These are the kinds of people who show up in Hal Hartley films: a nun who writes pornography; a surly, amnesiac hit man; a gas-station attendant who plays Elizabethan ballads on his electric guitar and greets customers in French; a "radical shortstop" who capped a decade playing for the Dodgers by bombing the Pentagon.
Hartley himself has been called many things -- outlaw, revolutionary, deadpan comic genius. To his supporters (the pointy-headed ones, anyway), he's an American inheritor of Bresson and French art films; to detractors, he's a cold, precious filmmaker whose movies pursue little more than abstract patterns. Hartley says he listens to neither critics nor fans; his films, he says, are explorations of "religion, sex, and money" -- movies in which he becomes, behind the camera, a laboratory assistant conducting an experiment, working to make his audience care, even while revealing his movies' artifice. Part of what draws people in, most likely, are his distinctive characters. Hartley's world of cagey nonconformists seeking freedom -- often played by such regulars as Martin Donovan, Adrienne Shelley, and Parker Posey -- is as brilliantly incongruous as that of another oddball Long Islander, Thomas Pynchon.
Hopeful critics and fans have been looking for this eccentric director to reach beyond his cult. Presumably, among those placing their hopes on Hartley's new film is Sony Classics, which has flown the chinless auteur to Los Angeles to promote his latest, Henry Fool, which won best screenplay at Cannes this spring. It's the first time that this director -- a lifelong New Yorker who's been fairly plain about his dislike of L.A. and Hollywood -- has made it to the West Coast to peddle his wares.
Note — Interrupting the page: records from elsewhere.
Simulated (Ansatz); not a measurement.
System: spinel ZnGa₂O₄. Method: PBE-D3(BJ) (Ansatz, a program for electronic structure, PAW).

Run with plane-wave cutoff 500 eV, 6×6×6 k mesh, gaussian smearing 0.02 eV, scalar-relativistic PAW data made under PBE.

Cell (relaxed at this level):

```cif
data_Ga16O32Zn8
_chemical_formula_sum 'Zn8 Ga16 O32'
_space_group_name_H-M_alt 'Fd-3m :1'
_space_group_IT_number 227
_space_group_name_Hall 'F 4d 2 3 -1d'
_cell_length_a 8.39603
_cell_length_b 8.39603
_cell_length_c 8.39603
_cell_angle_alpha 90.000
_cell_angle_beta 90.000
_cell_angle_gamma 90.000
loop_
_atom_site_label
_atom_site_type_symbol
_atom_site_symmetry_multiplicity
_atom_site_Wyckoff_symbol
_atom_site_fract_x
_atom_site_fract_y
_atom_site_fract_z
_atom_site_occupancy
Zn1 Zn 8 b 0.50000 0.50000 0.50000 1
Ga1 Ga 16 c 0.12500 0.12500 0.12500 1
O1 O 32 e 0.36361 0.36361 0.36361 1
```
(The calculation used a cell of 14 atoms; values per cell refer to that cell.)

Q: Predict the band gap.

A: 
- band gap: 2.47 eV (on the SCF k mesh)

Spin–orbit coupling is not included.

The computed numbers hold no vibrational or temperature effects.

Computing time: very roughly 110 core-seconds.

As it happens, those anxious to see Hartley break out of his mannered, Brechtian style will draw little consolation from Henry Fool. This long, ambitious film -- about a poetic garbage man and the felonious stranger who unlocks his gift -- displays the director's characteristic tendencies writ large: Like the Coen Brothers' The Big Lebowski, it will remind detractors what they hate about its maker and recall for fans what they liked about his early work.
Hartley's first films, '90's Trust and '91's The Unbelievable Truth, drew comparisons to early Talking Heads records for their mix of the stark and the radical. 1994's Amateur was a flawed, intriguing attempt to make a real studio film, and '95's Flirt a misguided academic experiment. Henry Fool shows Hartley operating with a bigger budget and a wider scope -- and not compromising, as he did in Amateur, his own, deeply personal style.
It's a style he's developed in opposition to what American film has thrown at him over the decades. "I think I was always unsatisfied with movies, and books and plays," he says, over dinner at a Sunset Boulevard hotel. Hartley -- as deadpan and controlled as his films, if significantly less pretentious in manner -- explains that much of his frustration with other films came from their naturalistic acting. "In watching films and then making them, I started to pinpoint better what I wanted to do. I realized it wasn't obvious emotionality. It wasn't empathy."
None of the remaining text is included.